In Kerala, every village will have a corner shop selling beef curry, and, if you are not conditioned into being revolted by it, the combination with parantha is delicious. In the Northeast and Goa, beef is available at will. In many parts of India, you have to search for beef but will get it in areas of sizeable Christian and Muslim population. Many, a huge number of Hindus included, lead harmless, satiated beef-eating lives.
This week, the President gave assent to a bill that allows anyone slaughtering cattle in Madhya Pradesh to be put into jail for seven years. It’s like an anti-terrorism law. Were the police to barge in and charge you with cow slaughter, you have to prove you didn’t do it. (As an aside, the BJP tried to bring this in under the anti-terrorism law, Pota, when it was in power at the Centre).

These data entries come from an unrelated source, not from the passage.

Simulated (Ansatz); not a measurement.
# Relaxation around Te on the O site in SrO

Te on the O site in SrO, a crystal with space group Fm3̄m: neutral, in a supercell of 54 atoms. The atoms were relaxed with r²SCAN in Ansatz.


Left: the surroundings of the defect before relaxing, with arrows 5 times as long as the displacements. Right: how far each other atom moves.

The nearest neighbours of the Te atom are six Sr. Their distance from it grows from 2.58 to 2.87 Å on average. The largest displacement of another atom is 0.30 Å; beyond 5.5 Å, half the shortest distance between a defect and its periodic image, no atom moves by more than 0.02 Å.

India’s post-Independence legal relationship with the cow has been bizarre. A paper ‘Negotiating the ‘Sacred’ Cow: Cow Slaughter and the Regulation of Difference in India’ by Shraddha Chigateri went into some depth over the question. It reveals an extraordinary self-deception by the makers of our Constitution.
It’s self-evident that cow slaughter laws exist as a right-wing service to ‘Hinduism’. Madhya Pradesh has a BJP government. Rajasthan, which has a 10-year jail sentence for cow slaughter, is another Hindu right-wing stronghold. But there’s a catch. Laws cannot be made unless there is a basis for them in the Constitution. The right to make a law banning cow slaughter comes from Article 48, a directive principle, which says, ‘The State shall endeavour to organise agriculture and animal husbandry on modern and scientific lines and shall, in particular, take steps for preserving and improving the breeds, and prohibiting the slaughter, of cows and calves and other milch and draught cattle.’ Cow protection, a purely emotional and medieval concept, is therefore bizarrely clubbed with the promotion of modernism and science.
You can thank the dynamics of politics for it. When the Constitution was being framed, powerful Hindu right-wingers, led by Rajendra Prasad, insisted on a ban. Nehru and Ambedkar were vehemently opposed, since it went against India’s secular status. So, what we got was what we are famous for: the middle path, which makes no sense.